We often use primitive json types to encode more structured types, for instance we might have something like:
{"created": 1493856000}
where created
is, in our code, a java.time.Instant
instead of an int
. So we need a way to transform a value that has been decoded. We'll call it map
, since it is very similar in spirit to mapping over a List
or an Option
:
default <U> Decoder<U> map(Function<T, U> f) {
return json -> this.decode(json).map(f);
}
Essentially decA.map(f)
creates a new decoder that uses the decode
method of decA
and then applies f to the result, if it succeeds. Assuming we have a JIntegerD
that decodes integers, we can use it like this:
Decoder<Instant> instantD = JIntegerD.map(seconds -> Instant.ofEpochSecond(seconds));
We'll also want to decode objects with multiple fields, so let's start by decoding a single field and worry about combining fields later. We can be sure that the user of our field
decoder will need to provide a key, but how do we know that the value is valid? Well, we'll just accept another Decoder! Our function will accept a Decoder and return another Decoder.
And so, our field
is defined as follows:
public static <T> Decoder<T> field(String key, Decoder<T> valueDec) {
return json -> JObjectD.decode(json)
.flatMap(obj -> obj.get(key)
.toRight("missing field: " + key))
.flatMap(val -> valueDec.decode(val)
.mapLeft(decError -> "field " + key + ": " + decError)
);
}
Which reads:
- we ensure that the top value is a json object
- given an json object, we ensure the value for the key exists
- if it doesn't we provide an error message
- given the value is defined in the object, we apply the provided decoder
- if decoding fails we provide an error message referencing the field
We can now look at a value like {"name": "John", "age": 19}
and read the name
! But we kinda need both name
and age
, right? We'll get there, but let's do another
combinator first.
It's often useful to deal with values with differing shapes that we unify to
a single type, for example we might want to accept both these values:
{"id": 123}
{"id": "123"}
by converting the first one to a string. Another example could be:
{"square": {"side": 5}}
{"circle": {"radius": 3}}
where both Square
and Circle
are subtypes of Shape
. For this we'll make a new combinator, oneOf
:
public static <T> Decoder<T> oneOf(Decoder<T> first, Decoder<T> second) {
return json -> {
Either<String, T> fstRes = first.apply(json);
if (fstRes.isRight())
return fstRes;
Either<String, T> sndRes = second.apply(json);
if (sndRes.isRight())
return sndRes;
// both are left
return Either.left("both decoders failed: (" + fstRes.getLeft() + ") & (" + sndRes.getLeft() + ")");
};
}
There's no reason to limit oneOf
to only two decoders, this is only for
demonstration purposes.
Some assembly required
We'll now see a way to chain decoders. One example is similar to the previous one, but in this case we have a versioned
protocol:
{"version": "v1", "name":...}
{"version": "v2", "Name":...}
We can do this by first decoding the version
field and selecting a decoder depending on that value, we'll write an andThen
(could also be called flatMap
) combinator for this:
default <U> Decoder<U> andThen(Function<T, Decoder<U>> f) {
return json ->
this.decode(json)
.map(decoded -> f.apply(decoded).decode(json))

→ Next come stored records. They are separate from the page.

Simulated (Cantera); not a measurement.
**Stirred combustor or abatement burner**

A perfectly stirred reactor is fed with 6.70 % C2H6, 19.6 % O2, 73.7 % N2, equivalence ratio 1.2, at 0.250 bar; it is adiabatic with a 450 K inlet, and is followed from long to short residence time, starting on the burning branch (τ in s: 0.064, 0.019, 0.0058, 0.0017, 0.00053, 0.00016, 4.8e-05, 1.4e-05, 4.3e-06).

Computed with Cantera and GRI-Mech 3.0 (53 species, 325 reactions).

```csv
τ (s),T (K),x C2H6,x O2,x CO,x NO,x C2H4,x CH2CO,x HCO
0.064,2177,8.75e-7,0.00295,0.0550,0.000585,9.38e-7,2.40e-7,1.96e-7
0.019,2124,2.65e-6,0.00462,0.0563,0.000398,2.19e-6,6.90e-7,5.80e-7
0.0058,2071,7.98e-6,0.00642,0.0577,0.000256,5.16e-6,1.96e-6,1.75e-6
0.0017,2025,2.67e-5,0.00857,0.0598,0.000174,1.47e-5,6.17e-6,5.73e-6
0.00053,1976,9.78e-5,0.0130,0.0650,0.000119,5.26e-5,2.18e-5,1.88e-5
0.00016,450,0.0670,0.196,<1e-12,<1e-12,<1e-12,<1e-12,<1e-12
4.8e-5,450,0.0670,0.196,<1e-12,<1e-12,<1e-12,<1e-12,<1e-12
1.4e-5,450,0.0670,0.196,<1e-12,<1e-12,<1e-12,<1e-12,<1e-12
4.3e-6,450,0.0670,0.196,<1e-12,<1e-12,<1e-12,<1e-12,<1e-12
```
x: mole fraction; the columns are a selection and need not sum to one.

.getOrElseGet(Either::left);
}
This one might look a little strange, let's break it down:
- First we apply the
this
decoder, in our example it decodes theversion
field - If the decoder succeeded, apply
f
which chooses the next decoder, in our examplef
takes the version string and
selects the decoder- we apply the selected decoder to the same value, in this case, we read the same object that contained the
version
- we apply the selected decoder to the same value, in this case, we read the same object that contained the
- If it fails we just return the error
And this is how we could use it for our example:
field("version", JStringD)
.andThen(version ->
version.equals("v1") ? v1Decoder :
version.equals("v2") ? v2Decoder :
// fail decoding since we don't know the version
);
With andThen
we finally have a way to combine multiple fields into a single value.
Given the constructor User(String firstName, String lastName)
we can build a decoder for User
:
Decoder<User> userDecoder = field("firstName", JStringD)
.andThen(firstName -> field("secondName", JStringD)
.map(secondName -> new User(firstName, secondName))
);
Notice that the last lambda has both firstName
and secondName
in scope, because we have nested map
inside andThen
. This looks confusing, and it's easy get the nesting wrong, so we'll write some combinators that express the pattern of combining multiple values into one, for example, combining 3 values:
public static <A, B, C, T> Decoder<T> map3(Decoder<A> aD, Decoder<B> bD, Decoder<C> cD, Function3<A, B, C, T> f) {
return
aD.andThen(_a ->
bD.andThen(_b ->
cD.map(_c ->
f.apply(_a, _b, _c))));
}
Of course this isn't pretty either, but as a library function we only need to write it once, and now, given the constuctors:
StreeName(String streetName)
User(String firstName, String lastName, StreeName streetName)
we can build the decoder for User
:
Decoder<StreetName> streetNameD = JStringD.map(StreeName::new);
Decoder<User> userDecoder = map3(
field("first_name", JStringD),
field("last_name", JStringD),
field("address", field("street", streetNameD)),
User::new
);
Which is much cleaner, and is visually consistent with the structure we are expecting. We did it!
Conclusion
Is it better than the reflection-based approach? Here are the main benefits of decoders over it:
- Much more flexible, you don't need to load Jackson modules or play nice with other frameworks to work with the datatypes you want, just write a function.
- Checked at compile time, you can't say you have a decoder for
User
unless you provide all the values that the constructor requires. - There are no implicit conversions (unless you want to). Many Java libraries will, for example, silently convert a json number into a string if you read the value as string. This allows obvious schema errors to hide or to be visible much later.
- Data is decoupled from its json representation.
The obvious downside is that you have to write more code. In the end it depends, if you've never had a problem with reflection-based json libraries there might be no reason to change.
We have created an bunch of functions, condensing a series of verbose operations (e.g. is this an object? does it have a name
field?, is that field a string?) into an declarative API for defining an expected structure.
Additionally, the API is completely open for composition, you can combine decoders almost infinitely (be mindful of the stack, though) for complex structures and build your own combinators. This combinator approach is also not constrained to json, and it offers interesting benefits for library design in other domains.
Some other examples where combinators are used are scodec, for working with binary data, and Parsec, for building parsers.
Here are some Java decoding libraries for json built this way:
- json-decoder, which I built and motivated this blog post
- immutable-json, which is has some differences and more features, and was an obvious inspiration
Finally, the code in this post is available here.
Hope you find this as interesting as I did!